SAGAN-VI: When Jets Meet Filaments -- Environmental Imprints on the Growth of Giant Radio Galaxies

TL;DR

This study investigates how the large-scale filamentary cosmic environment influences the growth, morphology, and orientation of giant radio galaxies (GRGs), revealing that jet alignment with filaments, not proximity, is key to their giant size.

Contribution

It provides the first detailed analysis of the relationship between filament environment and the morphology and size of GRGs, emphasizing jet-filament alignment as a critical factor.

Findings

GRGs and SRGs have similar filament occupancy.

GRGs show larger jet-filament alignment angles.
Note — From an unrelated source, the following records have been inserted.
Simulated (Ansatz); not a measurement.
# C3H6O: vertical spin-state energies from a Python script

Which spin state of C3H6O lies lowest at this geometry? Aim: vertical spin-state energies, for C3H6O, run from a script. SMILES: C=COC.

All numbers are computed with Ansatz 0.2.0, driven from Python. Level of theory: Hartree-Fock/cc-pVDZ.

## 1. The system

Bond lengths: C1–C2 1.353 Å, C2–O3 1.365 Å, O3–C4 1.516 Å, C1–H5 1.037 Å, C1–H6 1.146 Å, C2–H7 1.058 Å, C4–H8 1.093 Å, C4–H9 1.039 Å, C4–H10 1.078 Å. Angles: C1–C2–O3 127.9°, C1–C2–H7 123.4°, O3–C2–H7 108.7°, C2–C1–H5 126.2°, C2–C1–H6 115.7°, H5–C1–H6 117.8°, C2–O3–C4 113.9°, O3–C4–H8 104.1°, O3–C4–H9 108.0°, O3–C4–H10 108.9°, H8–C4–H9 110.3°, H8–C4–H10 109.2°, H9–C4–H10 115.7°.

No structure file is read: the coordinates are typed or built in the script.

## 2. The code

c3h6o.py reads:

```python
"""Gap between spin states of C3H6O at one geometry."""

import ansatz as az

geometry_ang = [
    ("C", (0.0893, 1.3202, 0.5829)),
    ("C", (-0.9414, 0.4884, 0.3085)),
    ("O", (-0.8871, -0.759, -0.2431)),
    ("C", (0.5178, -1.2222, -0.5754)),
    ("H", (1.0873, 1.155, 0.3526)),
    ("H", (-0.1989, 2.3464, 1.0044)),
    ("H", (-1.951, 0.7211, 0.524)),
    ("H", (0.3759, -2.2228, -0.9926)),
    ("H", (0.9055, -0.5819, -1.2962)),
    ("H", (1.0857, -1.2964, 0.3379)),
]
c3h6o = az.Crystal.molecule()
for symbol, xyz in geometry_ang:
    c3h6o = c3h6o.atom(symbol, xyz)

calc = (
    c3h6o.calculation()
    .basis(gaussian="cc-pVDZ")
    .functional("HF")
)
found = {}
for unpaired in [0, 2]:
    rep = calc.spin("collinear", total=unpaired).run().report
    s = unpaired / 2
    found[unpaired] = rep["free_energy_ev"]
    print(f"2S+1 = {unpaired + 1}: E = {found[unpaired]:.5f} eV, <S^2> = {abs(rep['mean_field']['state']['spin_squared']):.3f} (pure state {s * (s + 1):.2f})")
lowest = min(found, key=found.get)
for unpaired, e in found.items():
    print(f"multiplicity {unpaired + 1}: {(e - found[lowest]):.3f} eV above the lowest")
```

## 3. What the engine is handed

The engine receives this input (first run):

GRGs exhibit greater morphological asymmetry.

Abstract

Giant radio galaxies (GRGs) represent the largest individual astrophysical structures, rivalling galaxy clusters in physical extent. Understanding how they attain such scales demands examining their large scale cosmic surroundings, particularly the under explored filament environment. We quantify the three dimensional (3D) distance of GRGs from the nearest filament spine; test how this distance correlates with their growth and formation of different morphological classes; assess whether their radio jets exhibit preferred orientations relative to filament axes; and examine how filament anisotropy from spine to periphery modulates radio morphology. We employed a filament catalogue from the SDSS together with the largest GRG catalogue currently available. For each source, we measured the comoving distance to the nearest filament spine, the projected jet spine orientation angle, and quantified lobe asymmetry via the arm length ratio (ALR). These metrics trace proximity, directionality, and the impact of filamentary environment on morphology. We then compared GRGs with a control sample of small radio galaxies (SRGs) to constrain the environmental factors that regulate the attainment of giant sizes. We validated the robustness of our results via bootstrap resampling and non parametric statistical tests. Our results show that GRGs and SRGs have similar filament occupancy. By contrast, GRGs preferentially display larger alignment angles relative to filament spines, while SRG orientations are consistent with a random distribution. GRGs further show enhanced morphological asymmetry, reflected in lower ALR values than SRGs. Attainment of giant sizes is not governed by proximity to filaments; rather, it correlates with jet filament alignment. Abridged.